Basic Plot Summary: A prince wants to marry a genuine princess, but has difficulty finding one whom he finds suitable. One stormy night, a girl claiming to be a princess shows up at the castle, dripping wet and seeking shelter. The queen doubts she is actually a princess and tests her by placing a single pea under 20 mattresses and feather beds. The next morning, the princess is bruised and tired, after a sleepless night, proving her sensitivity, which confirms her royal pedigree. The prince and princess are married and the pea is displayed in a museum.
Hans Christian Andersen included this story in his first collection of fairy tales, published in 1835, stating that he had heard the story told as a folk tale when he was a child. He was very proud of this first volume of stories and disappointed by the poor critical reception. He felt that it was his fairy tales that would make his name and, of course, he was ultimately correct. Some feel that this story represented the author’s own feelings of being seen as unworthy by Danish society and in constant need of proving himself. The story has been adapted for opera, television and film and a very successful Broadway musical comedy, Once Upon a Mattress, which featured Carol Burnett. I’ve always liked this story, although I am pretty sure I couldn’t possibly sleep on 20 mattresses (for fear of falling off). Does this make me a princess? I’m pretty sure it does.
The Princess and the Pea – Using oil paints, printed paper and palette paper, author/illustrator Rachel Isadora sets this story in Africa, with a prince who travels the world to find his princess. He meets girls from three different regions of Africa (Ethiopia, Somalia and Kenya) and they all say hello in different languages. When he returns home, a princess shows up at his house and the story follows the original from there, ending with the pea going to the museum. I love the artwork and the bold colors and patterns. A note in the back of the book translates the three different versions of ‘hello.’ I liked this one a lot. (G.P. Putnam’s Sons, 2007)
The Princess and the Pea in Miniature – Author/illustrator Lauren Child never liked the fact that the princess complained to her hostess about the pea under the mattresses, so the princess here keeps her poor sleep to herself and only gives her discomfort away when grimacing while bending to pick up a teacup. The story text here is fun and conversational, with text that changes sizes and fonts to emphasize certain words. The artwork is extraordinary. Ms. Child crafted miniature scenes from paper, dollhouse furniture and other homemade items and acclaimed photographer Polly Borland captured the images for the book. It’s a delightful and visually appealing version of the story. (Hyperion Books for Children, 2006)

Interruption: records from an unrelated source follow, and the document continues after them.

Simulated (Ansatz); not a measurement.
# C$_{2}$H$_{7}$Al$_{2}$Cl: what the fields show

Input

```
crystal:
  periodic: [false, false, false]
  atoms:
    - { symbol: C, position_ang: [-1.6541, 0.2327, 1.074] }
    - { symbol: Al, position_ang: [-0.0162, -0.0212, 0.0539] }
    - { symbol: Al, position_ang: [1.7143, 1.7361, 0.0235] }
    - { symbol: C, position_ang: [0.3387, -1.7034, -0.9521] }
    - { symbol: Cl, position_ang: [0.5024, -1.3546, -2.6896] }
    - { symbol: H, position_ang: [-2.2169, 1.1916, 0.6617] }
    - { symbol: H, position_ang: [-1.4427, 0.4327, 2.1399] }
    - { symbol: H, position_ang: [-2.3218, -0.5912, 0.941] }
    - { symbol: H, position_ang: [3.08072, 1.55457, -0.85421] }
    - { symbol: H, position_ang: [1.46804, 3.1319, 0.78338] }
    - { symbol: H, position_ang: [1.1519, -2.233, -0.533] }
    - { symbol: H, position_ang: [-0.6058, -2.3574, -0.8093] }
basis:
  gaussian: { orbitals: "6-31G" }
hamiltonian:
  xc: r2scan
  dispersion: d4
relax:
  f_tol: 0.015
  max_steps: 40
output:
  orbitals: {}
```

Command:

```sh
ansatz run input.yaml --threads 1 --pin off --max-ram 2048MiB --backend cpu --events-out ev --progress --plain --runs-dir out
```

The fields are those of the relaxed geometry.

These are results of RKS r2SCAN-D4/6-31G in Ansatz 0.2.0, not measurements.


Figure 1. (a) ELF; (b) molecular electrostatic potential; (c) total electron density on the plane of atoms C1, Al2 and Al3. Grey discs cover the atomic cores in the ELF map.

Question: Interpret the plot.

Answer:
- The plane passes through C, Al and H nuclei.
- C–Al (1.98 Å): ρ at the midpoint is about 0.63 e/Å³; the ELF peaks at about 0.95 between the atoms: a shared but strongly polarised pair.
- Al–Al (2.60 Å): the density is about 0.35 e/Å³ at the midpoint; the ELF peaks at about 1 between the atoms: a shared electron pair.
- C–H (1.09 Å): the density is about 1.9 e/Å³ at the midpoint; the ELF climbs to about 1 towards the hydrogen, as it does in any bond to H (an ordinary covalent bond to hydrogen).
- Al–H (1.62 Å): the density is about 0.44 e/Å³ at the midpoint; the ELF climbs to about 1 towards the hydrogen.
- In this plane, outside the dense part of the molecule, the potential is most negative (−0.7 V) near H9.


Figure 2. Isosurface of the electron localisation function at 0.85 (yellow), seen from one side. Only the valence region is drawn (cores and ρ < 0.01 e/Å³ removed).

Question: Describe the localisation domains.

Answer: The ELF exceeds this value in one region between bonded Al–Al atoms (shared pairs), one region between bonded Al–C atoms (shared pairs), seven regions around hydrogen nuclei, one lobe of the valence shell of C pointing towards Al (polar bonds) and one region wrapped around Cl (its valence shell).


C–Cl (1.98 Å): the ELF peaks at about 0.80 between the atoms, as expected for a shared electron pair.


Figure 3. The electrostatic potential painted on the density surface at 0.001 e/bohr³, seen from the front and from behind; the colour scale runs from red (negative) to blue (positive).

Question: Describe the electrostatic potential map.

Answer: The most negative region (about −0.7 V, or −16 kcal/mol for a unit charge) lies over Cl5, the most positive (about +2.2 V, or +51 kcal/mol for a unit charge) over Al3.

Once Upon a Princess and a Pea – In a very character-based update to the story, author Ann Campbell gives both the prince and princess more investment and control over their lives and their choices. They meet on the road when the princess is fleeing from an intended arranged marriage and the prince is interviewing (and rejecting) princesses, per his parents’ instructions. Illustrator Kathy Osborn Young makes her picture book debut here, after making a name for herself as a frequent cover artist for New Yorker magazine. Her illustrations here are colorful, but a little on the surreal side. I really liked this take on the traditional story. (Stewart, Tabori & Chang, 1993)
The Penguin and the Pea – This version sticks pretty closely to the original, other than the fact that the characters are all penguins. Author/illustrator Janet Perlman has rewritten a few different fairy tales with penguin characters, as well. There were really no other changes to the story to accommodate the inclusion of penguins, which makes me think Ms. Perlman just really enjoyed drawing anthropomorphic penguins. The artwork began as ink drawings on paper that were then digitally colored. Overall, I enjoyed it but wish there had been other elements of the story that fit the penguin motif. (Kids Can Press, 2004)
And what did we learn? What I take away from The Princess and the Pea is that it’s never a good idea to judge people by their appearance, as they are always more than what they seem.